I was really excited at the prospect of entering Tallinn, so I don’t want to be a wet blanket and rain on my own parade or anything, but if I’m being really honest, I’d have to say navigating the Estonian public transport system at 7am after a 16-hour bus ride from Poland was not something I enjoyed doing. And I enjoy most challenges.
Finding the right bus stop in the multi-faceted Warsaw bus terminal was emotionally-challenging enough, so when I arrived in Tallinn super-early in the morning to find a severe lack of signage, memories of the previous day came flooding back. On top of that, I’d had next-to-no sleep, the air was cold, the torrential rain was…torrential, and I had only consumed two coffees, a litre of juice, and around 10 sour-tasting berries that I thought were blueberries in a 24-hour period.
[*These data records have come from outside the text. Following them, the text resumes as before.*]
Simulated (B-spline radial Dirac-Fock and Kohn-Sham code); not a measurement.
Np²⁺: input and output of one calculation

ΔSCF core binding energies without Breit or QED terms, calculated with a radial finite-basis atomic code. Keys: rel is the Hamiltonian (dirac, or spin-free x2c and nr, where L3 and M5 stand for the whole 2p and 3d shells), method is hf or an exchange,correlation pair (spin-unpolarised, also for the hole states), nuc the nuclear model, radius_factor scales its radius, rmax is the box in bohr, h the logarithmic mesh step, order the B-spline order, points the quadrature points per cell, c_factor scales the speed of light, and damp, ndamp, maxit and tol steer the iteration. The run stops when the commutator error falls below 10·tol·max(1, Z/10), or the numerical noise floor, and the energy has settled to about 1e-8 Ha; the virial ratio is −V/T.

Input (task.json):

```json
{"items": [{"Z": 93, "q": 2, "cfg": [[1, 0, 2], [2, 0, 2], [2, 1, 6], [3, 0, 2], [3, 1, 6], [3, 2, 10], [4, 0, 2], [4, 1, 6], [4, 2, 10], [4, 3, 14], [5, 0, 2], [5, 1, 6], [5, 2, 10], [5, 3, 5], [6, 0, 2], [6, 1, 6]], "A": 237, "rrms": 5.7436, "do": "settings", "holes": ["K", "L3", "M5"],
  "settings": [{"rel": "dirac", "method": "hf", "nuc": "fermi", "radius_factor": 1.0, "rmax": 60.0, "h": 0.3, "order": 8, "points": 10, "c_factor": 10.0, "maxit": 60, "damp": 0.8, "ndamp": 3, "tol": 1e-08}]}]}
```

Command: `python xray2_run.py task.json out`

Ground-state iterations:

When you’re travelling alone, you quickly discover that losing the will to go on achieves nothing because no one in your vicinity knows you enough to care – you learn top deal with situations pretty efficiently. So I stood there with my giant bag and remembered piloting my way through torrents of snow in Iceland, having to illegally hitchhike in Bulgaria, spending 13-hours overnight on a packed train in India, and visiting the Tower of London in Jeffrey Campbell’s during flash floods, and I realised getting from the bus station to town couldn’t be nearly that difficult, got over it, and started looking for solutions.
After unsuccessfully trying to connect to the bus station wifi (the wifi signup page involved inputting a password you could only retrieve by checking your emails…just think about that for a minute), I milled around for a while trying to decipher what few signs I could see, eventually used an offline map to find a tram stop, and found a Swiss guy who was trying to get to Helsinki.
Together we trudged to the tram stop, arrived, put our bags down, bought tickets from the machine (which was very easy, thankfully), and met a supremely drunk man who tried to give us directions to the tram stop we were already at. We all got on the same tram and, despite our best efforts to convince him otherwise, Drunk Man attached himself to the idea that Swiss man and I were Netflix and chilling on the regular, and went on to talk about a host of things that basically boiled down to ‘don’t get married, it’s not worth it, Netflix and chilling is better’.
After bidding farewell to Drunk Man and Swiss Man, I hopped off at the stop on the outskirts of the old town of Tallinn, and I realised I’d have to walk the rest of the way.
It was still raining at this stage. A lot.
If you’ve ever been to Europe, you’ll be familiar with the layout of the majority of towns and cities – there’s the new part, and the old part. With cobbled streets, medieval architecture, floral windowpanes, stone castles, cathedrals, and a host of historical monuments, the old town is almost always where you want to be if you’re a tourist. On the other hand, due to the narrow streets adorned with ancient relics, and a lack of modern-day infrastructure, you usually have to leg it around the place yourself, which is fine if you don’t have a 20kg backpack (like me), and the old town you’re in isn’t on a hill (like Tallinn).
I heaved my way up the stony hill in the rain with the assistance of a map, spent the usual 20-odd minutes being lost, discovered I had been floundering around in front of my destination for a solid five-minutes, realised the hostel was locked, asked a nearby shopkeeper (a bemused 16-year-old) if I could use her phone, contacted the hostel and asked them to unlock the door, walked inside, made coffee, and felt pretty pleased with myself.
Sure, I wasn’t allowed in to my room for an additional five-hours due to my early arrival, but you know, it still felt pretty good to finally be there, so I went back down to the bemused 16-year-old and bought a pile of chocolate for breakfast in celebration because I’m an adult and I can do what I want.